The Nokia plant is due to open on February 11 and is expected to have a final workforce of 3500. The company has been recruiting around 100 people a week recently, according to some reports. Nokia has invested around $88m in the factory, but according to local press reports, it may be extended further to make it the world's largest handset factory.
The factory will replace one in Bochum, Germany, where labour costs are ten times higher and mobile phone sales are growing much slower than in Central and Eastern Europe. When Nokia announced the move last spring, Raimo Puntala, senior vice president for Nokia's operations and logistics, said the reasons for the plant's location in Romania were the country's availability of skilled labour, its good inbound and outbound logistics connections, its overall efficiency and the long industrial tradition in the area. Cluj-Napoca has a well-regarded technical university and is located on the road between Bucharest and Western Europe via Hungary, which is currently being upgraded to a European-standard motorway, with links to Serbia as well.
The decision has caused considerable controversy in Germany, with Finance Minister Peer Steinbrueck accusing Nokia of caravan capitalism and other leading parliamentarians switching to other companies' handsets.
The benefits for the region, however, will be sizeable. The factory will be located in an industrial park where Nokia's suppliers will be encouraged to base their operations, further boosting local employment. An additional benefit is the expected effects of the transfer of skills and technology to other sectors as well as more interest and investment in Cluj-Napoca's university if it can effectively build links with Nokia and its partners. It is hoped the factory will encourage young people to stay in the area rather than seeking employment in Western Europe, as many Romanians have done in recent years, reducing the workforce in an already tight labour market. If successful, it will illustrate the benefits FDI can bring.
The National Bank of Romania (BNR) reported that Romania secured more than $9.7bn in FDI in the first eleven months of last year, comparing favourably to the rest of the region. Hungary, with roughly half the population of Romania, but a significantly larger economy attracted $4.4bn of FDI last year, according to the Hungarian finance ministry.

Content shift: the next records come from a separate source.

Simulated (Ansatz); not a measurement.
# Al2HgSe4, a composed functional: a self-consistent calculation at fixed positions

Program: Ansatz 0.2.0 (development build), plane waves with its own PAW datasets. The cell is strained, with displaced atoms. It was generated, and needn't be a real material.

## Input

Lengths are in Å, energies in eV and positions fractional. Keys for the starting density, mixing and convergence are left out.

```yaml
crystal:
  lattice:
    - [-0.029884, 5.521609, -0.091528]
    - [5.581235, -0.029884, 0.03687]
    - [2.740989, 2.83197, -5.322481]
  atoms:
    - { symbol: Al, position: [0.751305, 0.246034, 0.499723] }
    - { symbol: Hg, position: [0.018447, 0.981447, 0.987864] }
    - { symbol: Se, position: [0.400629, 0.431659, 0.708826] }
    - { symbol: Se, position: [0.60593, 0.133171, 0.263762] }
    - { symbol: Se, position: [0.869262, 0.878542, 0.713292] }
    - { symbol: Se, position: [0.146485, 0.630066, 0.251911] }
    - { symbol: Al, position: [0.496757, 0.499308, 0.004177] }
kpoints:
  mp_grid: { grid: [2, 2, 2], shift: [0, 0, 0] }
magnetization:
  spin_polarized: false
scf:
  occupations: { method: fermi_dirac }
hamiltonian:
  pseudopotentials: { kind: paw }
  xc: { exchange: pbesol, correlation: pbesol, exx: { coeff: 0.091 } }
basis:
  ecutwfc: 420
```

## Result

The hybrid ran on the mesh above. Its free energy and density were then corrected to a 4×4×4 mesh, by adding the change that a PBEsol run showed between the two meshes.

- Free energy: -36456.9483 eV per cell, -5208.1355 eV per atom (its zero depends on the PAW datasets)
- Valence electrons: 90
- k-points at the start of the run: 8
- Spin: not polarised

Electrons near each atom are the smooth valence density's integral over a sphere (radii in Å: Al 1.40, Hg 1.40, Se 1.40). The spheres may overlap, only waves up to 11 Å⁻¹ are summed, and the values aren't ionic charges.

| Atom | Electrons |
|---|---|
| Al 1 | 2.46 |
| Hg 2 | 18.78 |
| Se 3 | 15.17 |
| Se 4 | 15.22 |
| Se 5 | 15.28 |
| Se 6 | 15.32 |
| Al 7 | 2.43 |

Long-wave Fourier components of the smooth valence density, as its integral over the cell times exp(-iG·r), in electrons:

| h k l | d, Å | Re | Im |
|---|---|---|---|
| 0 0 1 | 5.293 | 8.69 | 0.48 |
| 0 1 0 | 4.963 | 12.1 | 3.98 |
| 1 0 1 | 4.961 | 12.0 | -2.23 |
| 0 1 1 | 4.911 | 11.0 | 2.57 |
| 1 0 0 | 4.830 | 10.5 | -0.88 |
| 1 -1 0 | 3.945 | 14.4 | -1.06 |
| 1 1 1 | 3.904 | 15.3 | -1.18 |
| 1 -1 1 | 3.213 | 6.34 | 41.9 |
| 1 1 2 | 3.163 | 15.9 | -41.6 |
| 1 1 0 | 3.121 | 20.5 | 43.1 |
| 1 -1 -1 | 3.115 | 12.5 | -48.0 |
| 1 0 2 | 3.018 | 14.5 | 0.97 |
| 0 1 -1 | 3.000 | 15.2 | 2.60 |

The launch therefore comes at a time when fears are rising that the global credit crunch and uncertainty about the Romanian economy may stem investment. FDI has been a driving force behind much of the country's growth in recent years and has contributed to offsetting its troubling current account deficit.
While the FDI inflow last year represents a drop from the $13.3bn received in 2006, it is largely because there were fewer big-ticket privatisations of government assets to bring in lump sums last year. These included tenders for infrastructure projects such as the Cernavoda nuclear power plant, as well as privatisations in the automotive sector. FDI covered 43% of Romania's $22.6bn current account deficit between January and November 2007, according to BNR data. FDI brings in foreign currency to Romania, offsetting the outgoings of purchases of foreign currency-denominated imports.
However, last year the current account deficit grew as FDI fell. While the deficit is likely to be smaller in 2008 due to the weakening of the Romanian currency and a slight shrinkage in consumer demand, FDI could well decline further. It should be noted however, that a fall in FDI may in fact cause a fall in imports, positively affecting the current account, as many investors, particularly in industry, import capital goods such as machinery and construction materials in large amounts.
Additionally, confidence in Romania's stability has weakened in recent months. Observing political squabbles, higher-than-expected inflation, the growing current account deficit, hikes in public spending and a weakening of GDP growth, ratings agencies have flagged warnings. In November, Standard & Poor's downgraded Romania's outlook, and on January 24, France-based credit insurance company Coface (Compagnie française d'assurance pour le commerce extérieur) kept the country's risk rating at A4-. Cristian Ionescu, Coface Romania's managing director, said, It is certain the recession now starting to become apparent in the US will influence European economies [...] Romania becomes a collateral victim of the international uncertainty-filled environment. He added that Romania's economy has been negatively affected by the US mortgage crisis.
Given these factors, Romania must consider how it can draw in more foreign investment in the long term. Nokia has noted Romania's current advantages in workforce, position and industrial tradition. However, as European Commission President Jose Manuel Barroso pointed out, if Nokia can move production from its home country to Germany, it also has the perfect right to move from there to Romania. Taking his logic to the next step, companies can of course move from Romania to a destination that offers them better value for their money. While this is of course unlikely in the next few years, given the scale of Nokia's investment, other industries have seen companies relocate from Romania as the conditions were no longer favourable - the textiles sector being one such example.
With wage growth in the country being the second-highest in the EU, Romania will not be able to capitalise on a relatively affordable workforce forever unless it works on other variables that draw in FDI. These include liberalising labour legislation, investing in and reforming education, reducing employment taxes and further developing infrastructure, which is currently insufficient. Finally, political stability and careful policy-making are a must.
Despite these macro-economic and policy concerns, Romania has managed to catch up with other Central and East European countries, becoming one of the hottest FDI destinations in Europe.